A newer columbarium was built down the hill.  I followed the walkway lined with dogwoods and azalea bushes. I took a deep breath, whispered my own words of encouragement then opened the doors in a beautiful marble entrance. I went to the room where I knew she was. I found her name on the wall and as soon as I saw it, my chest filled with all the pains of pent-up emotion.  I crumbled onto the bench in the center of the room. There was no one there so my tears and visible grief were uninhibited. After a few minutes of hard crying, I wiped my eyes and nose on the edge of my sleeve. Even alone, this embarrassed me and I couldn't help but laugh. Wiping tears on my sleeve in front of this woman I was grieving who had so much class and dignity.  Her grace was like no other and she was a gorgeous combination of Jackie O's style and Lucille Ball's captivating eyes.  Her brilliant smile joined her eyes connected with marble chisled rose cherry cheeks. 

She was my best friend's mother but she was like my mom too. She helped raised me since I was at her house a great deal of my middle and high school years. She cared for me and she loved me. We lost her beautiful spirit when we were only in our twenties. The pain was dreadful for me, but I couldn't imagine what her daughter was experiencing. Why take her mom? She was kind, generous and compassionate. She loved children, those who were her own and her children's friends.

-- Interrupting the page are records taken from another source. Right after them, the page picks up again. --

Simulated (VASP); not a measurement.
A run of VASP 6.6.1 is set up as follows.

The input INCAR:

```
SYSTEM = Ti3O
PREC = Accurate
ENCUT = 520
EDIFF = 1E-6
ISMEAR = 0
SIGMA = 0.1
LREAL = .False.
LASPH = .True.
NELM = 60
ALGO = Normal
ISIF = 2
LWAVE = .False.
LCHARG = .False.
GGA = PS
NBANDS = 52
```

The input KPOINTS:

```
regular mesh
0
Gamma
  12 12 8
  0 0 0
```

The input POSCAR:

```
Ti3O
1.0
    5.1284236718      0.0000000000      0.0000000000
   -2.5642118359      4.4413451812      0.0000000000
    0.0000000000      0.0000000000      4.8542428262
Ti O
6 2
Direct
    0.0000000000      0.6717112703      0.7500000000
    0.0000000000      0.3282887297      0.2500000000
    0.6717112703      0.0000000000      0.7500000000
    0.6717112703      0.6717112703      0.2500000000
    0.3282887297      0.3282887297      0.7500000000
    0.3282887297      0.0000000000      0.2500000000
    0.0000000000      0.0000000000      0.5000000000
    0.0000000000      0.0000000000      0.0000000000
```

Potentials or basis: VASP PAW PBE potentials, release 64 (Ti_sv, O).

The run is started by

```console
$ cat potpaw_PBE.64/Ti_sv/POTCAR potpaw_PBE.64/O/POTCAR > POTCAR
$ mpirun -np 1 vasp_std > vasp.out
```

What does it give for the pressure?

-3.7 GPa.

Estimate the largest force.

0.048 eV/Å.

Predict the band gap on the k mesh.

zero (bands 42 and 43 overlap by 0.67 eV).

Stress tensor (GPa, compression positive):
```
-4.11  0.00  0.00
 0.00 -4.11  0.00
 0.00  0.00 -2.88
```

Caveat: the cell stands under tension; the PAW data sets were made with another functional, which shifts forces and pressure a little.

Danny found me as I was drying my eyes with an unused section of my sleeve. He moved in beside me on the bench, offered a handkerchief that I could've used 15 minutes before and held my hand. He let a few moments pass then said, "Tell me about her." And I did. For over an hour. 

History repeats itself

Many, many years later, I had bosses who were a husband and wife team of a local school uniform store. They had two young, grown children - a son and a daughter - the same as my childhood friend. Unexpectedly and without reason, their mother died. Here again, I was faced with a death so sudden and untimely that mirrored the pain of so many years ago - watching two children - in their twenties deal with the white-hot pain of loss. Everything around them felt lonely and left a huge void in their life without their mom. I loved these two remarkable women. They left behind children and even though they were considered adults, they were still new to life on their own. It never made sense why some mothers are taken away when others seem as if they do not cherish their role at all.

So this Mother's Day and every other Mother's Day after this one means so much to me because I treasure the gift of mothers even more. Mother's Day tangles up a web of unresolved issues and stirs a myriad of emotions, but there are three things that are the clearest to me the older I get.

I am grateful for my mother.

I am grateful that I am a mother of a boy and a girl.

I am so grateful for the mothers who did a damn fine job raising their children especially those who were only given twenty years to do it. And there was no reward of watching their children's families grow. God bless every one of you who do the best you can with your children every day that you're given. Thank you for loving your children and also the ones who claim you as a mother figure in their life. 

Happy Mother's Day.

Seeds to Share: 
Proverbs 31:28 - Her children arise and call her blessed.